Monday, February 29, 2016

Scattered Dimples

Here is a bivariate, skewed distribution of finger wear and motion in taking a receipt from a gas pump in Greenfield, Indiana. Most wear is from fingers pushing down on the gas receipt as it exits the dispenser. There is some left-to-right variability in this placement, and many customers have dragged their fingers further downward to capture the receipt. This leaves an elongated, skewed pattern of wear from top-to-bottom. The dimpled surface of this pump also leaves the impression of a skewed scatterplot of individual points. We have seen wear patterns on gasoline pumps before.

Monday, February 22, 2016

Scuff and Wear

This is an doorway threshold between two rooms of a thrift store in Easton, Maryland. People step on or over scraping their feet on both sides of the edges of the raised threshold. More frequent steps and wear in the middle and fewer steps and less wear on the left and right edges all scuff away the black painted wood revealing a bell-shaped frequency distribution of wear.

Monday, February 15, 2016

Mesmerizing Movement

Nathan Yau of Flowing Data has put together an enthralling dynamic display of a Markov Chain of 1000 points simulating US Americans as they move through activities during their day. Color indicates activity and as this activity changes, the points move to another cluster. At rush hours and lunch there is a flurry of movement as points move from home, work, eating, leisure, etc. Leisure collects most points in the early evening, until late at night when most end up in a large yellow sleeping cluster on the right. It's captivating to watch the swirl of activity but also hard to follow anything but the biggest patterns of movement. To address this he also has static views of the paths the points take.
Eating, work, housework, and even leisure dominate this lunch hour view. See more here.

Monday, February 8, 2016

Correlation Guessing

Guess the Correlation is a game that asks you to do just that. Scatter plots are displayed and you respond with your best guess of the correlation. I found that I was consistently over-estimating the correlation. Perhaps I can train myself to make better guesses.Via Flowing Data.
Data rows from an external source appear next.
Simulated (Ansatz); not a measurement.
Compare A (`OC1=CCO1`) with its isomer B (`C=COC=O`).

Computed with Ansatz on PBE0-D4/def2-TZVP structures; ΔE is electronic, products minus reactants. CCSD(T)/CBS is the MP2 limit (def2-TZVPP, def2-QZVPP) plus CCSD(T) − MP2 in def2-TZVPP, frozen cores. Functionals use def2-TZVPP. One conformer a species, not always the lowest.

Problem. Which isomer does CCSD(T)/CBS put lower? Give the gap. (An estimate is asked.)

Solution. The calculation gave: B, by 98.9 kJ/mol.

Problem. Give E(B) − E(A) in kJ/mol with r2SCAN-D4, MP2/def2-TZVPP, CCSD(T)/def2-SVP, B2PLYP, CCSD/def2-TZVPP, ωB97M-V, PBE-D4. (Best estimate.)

(With the 8-bit graphics, this game looks like it was made in the 1980s for the Mario Brothers).

Monday, February 1, 2016

Learning The Alphabet

Software engineer Erik Bernhardsson took a sample of 50,000 fonts, with characters as varied as shown in the compilation above, and looked for basic underlying structure with a neural network. A neural network is statistically a linear combination of nonlinear functions of linear combinations of input variables. Here, the input variables are digital images of each font character expressed as vectors. Iterative adjustment, termed learning, is applied to produce a linear combination of the inputs. An output estimate of the input character is computed from the other set linear coefficients. All coefficients are chosen to minimize a measure of lack of fit. Bernhardsson then looked at the mean and median of the resulting output characters.
Mean of all the output fonts.
Median of all the output fonts.
Note how readable the mean and median fonts are, when the individual input fonts are extremely varied, as shown above in the first image. He goes on to interpolate fonts, apply random perturbations, and even generate new fonts by sampling from a multivariate normal distribution of the font vectors. 

A mean of a collection of fonts we have seen before using a technique of simple visual averaging.